The BRICs were different. Since O'Neill only looked at economics and never intended to devise a political alliance when he created the term, the countries he chose were very heterogeneous. Brazil and India are two democracies that are not yet fully established in today's order, while China and Russia have been established powers since 1945.
The four disagree on virtually everything, including trade, climate change, human rights, and the reform of global governance.
Despite all this, the BRICs turned into a household term among international policy- makers. Their leaders begun to refer to themselves as "BRIC members" and agreed that they needed to strengthen "intra-BRIC" ties.
In 2009 President Lula, President Medvedev, Prime Minister Singh and President Hu Jintao met for a BRIC summit in St. Petersburg. A second BRIC summit followed in April 2010 in Brasília.
Yet after initial optimism during negotiations and grand announcements about a "new world order," the BRIC members realized that their positions were too far apart to agree on any specific measures.
The BRICs' discontent with the system and claim for a greater say, their revisionist rhetoric, the vagueness about what should be changed and their eventually reluctant acknowledgement that the system is fundamentally sound showed that reality is more complicated than fiction, and that O'Neill's category is too broad to be meaningful.
What the success of the BRIC label really showed was that scholars and investors are not the only ones who search for a category that can capture reality. Heads of state long for a meaningful way to understand the world as well. The four leaders essentially met in St. Petersburg to try on the category O'Neill had devised for them.

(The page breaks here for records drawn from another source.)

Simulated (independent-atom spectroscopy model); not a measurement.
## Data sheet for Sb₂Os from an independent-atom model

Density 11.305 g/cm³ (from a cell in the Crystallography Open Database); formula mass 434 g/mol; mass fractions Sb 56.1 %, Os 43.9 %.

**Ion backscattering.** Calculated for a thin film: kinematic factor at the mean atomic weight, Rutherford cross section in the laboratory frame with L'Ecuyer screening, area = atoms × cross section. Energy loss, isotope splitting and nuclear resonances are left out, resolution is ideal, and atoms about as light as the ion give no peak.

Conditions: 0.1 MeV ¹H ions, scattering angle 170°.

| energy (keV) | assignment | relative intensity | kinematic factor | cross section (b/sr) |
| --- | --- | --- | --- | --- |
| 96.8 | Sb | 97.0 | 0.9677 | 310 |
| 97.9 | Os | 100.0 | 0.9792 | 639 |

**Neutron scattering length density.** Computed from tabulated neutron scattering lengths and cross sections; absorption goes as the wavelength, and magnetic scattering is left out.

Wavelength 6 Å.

Rather than pointing to their similarities, their behavior reflected their strong desire to comprehend which category they themselves belong to.
In a rapidly changing world were the traditional parameters of East vs. West, North vs. South and rich vs. poor no longer provide any guidance for rising powers, trying on the "BRIC hat" was merely another episode, yet certainly not the last, in their complex search for their identity and place in a world they will soon rule.